New York Post
December 1, 2002

NYPD APPEALS TO A HIRE POWER IN $PLURGE DEFENSE

By DAVID SEIFMAN and STEPHANIE GASKELL

The NYPD yesterday defended its decision to hire a recruiter - at a cost of up to $20 million - because the department expects to hire between 10,000 and 13,000 new officers over the next five years to deal with attrition, according to spokesman Michael O'Looney.

Under the city's emergency budget plan, the Police Department will delay hiring 1,900 recruits in a plan to trim the size of the force from 40,710 to 37,210 this year.

But in coming years, the NYPD will still have to fill vacancies created by such factors as retirement.

The Post reported yesterday that the NYPD is looking to spend up to $20 million over the next five years to hire a consultant to help the department recruit people to fill the ranks.

A contract with international headhunting firm Bernard Hodes Group Inc. is set to begin March 1.

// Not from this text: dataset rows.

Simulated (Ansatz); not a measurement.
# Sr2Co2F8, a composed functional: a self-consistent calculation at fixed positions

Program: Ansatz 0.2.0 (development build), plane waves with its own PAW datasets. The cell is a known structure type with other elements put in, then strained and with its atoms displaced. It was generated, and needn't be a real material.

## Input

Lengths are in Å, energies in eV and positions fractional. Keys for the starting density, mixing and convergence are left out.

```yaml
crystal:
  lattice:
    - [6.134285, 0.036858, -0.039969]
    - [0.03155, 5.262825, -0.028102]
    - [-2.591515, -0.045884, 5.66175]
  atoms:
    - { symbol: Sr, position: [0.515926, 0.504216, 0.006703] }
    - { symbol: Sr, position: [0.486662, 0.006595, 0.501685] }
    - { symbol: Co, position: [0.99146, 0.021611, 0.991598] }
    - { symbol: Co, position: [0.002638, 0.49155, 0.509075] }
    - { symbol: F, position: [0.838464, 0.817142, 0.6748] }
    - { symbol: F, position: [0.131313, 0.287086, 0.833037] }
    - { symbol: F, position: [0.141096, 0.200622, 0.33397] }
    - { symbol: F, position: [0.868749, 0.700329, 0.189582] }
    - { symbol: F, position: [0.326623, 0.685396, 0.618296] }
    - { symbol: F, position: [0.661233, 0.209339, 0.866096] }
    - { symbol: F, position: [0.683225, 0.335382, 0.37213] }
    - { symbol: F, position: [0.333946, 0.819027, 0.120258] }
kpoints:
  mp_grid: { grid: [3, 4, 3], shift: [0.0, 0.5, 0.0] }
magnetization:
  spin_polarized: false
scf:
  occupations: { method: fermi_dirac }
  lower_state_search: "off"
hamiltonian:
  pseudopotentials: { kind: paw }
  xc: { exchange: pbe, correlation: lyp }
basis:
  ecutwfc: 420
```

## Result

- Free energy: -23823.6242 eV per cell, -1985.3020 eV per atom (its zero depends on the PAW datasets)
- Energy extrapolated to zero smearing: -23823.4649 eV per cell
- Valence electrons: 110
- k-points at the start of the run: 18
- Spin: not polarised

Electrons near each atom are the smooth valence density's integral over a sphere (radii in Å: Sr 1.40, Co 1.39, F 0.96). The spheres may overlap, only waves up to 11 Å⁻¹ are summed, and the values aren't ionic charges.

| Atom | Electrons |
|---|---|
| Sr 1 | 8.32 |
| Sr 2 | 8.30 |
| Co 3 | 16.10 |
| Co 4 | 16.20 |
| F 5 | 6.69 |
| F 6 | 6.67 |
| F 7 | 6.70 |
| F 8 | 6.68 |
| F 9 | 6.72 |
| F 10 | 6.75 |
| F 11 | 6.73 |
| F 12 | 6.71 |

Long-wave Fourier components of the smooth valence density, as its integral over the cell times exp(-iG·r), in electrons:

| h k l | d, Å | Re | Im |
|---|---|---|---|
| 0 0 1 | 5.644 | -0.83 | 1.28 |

One official said the plan was drawn up 10 months ago - long before the city's serious budget woes became a reality. "Nothing's written in stone," the official said.

Still, the plan has some officials up in arms.

"Even if the city was rolling in dough, spending $20 million to recruit police officers is a dumb idea," said Pat Lynch, head of the Patrolmen's Benevolent Association.

"The solution is simple," he said. "Increase the salary of the cops and you'll have tens of thousands of young people clamoring to become New York's Finest."

"It used to be that the police officer was the best recruiter for this job. That's not the case today," said John Giangrasso, a PBA board member. "No one recommends their relatives to go on the job. And that's sad."

One city councilman - a former NYPD officer - called the plan "outrageous."

"I hope it's a bad rumor," said James Davis (D-Brooklyn). "Who would be foolish enough to spend $20 million on recruiting when the city's in a serious budget crisis? It's ridiculous."

Since 1986, turnout for the NYPD police officer exam has averaged 66 percent of those who apply. But only 26 percent showed up for the exam held in the fall.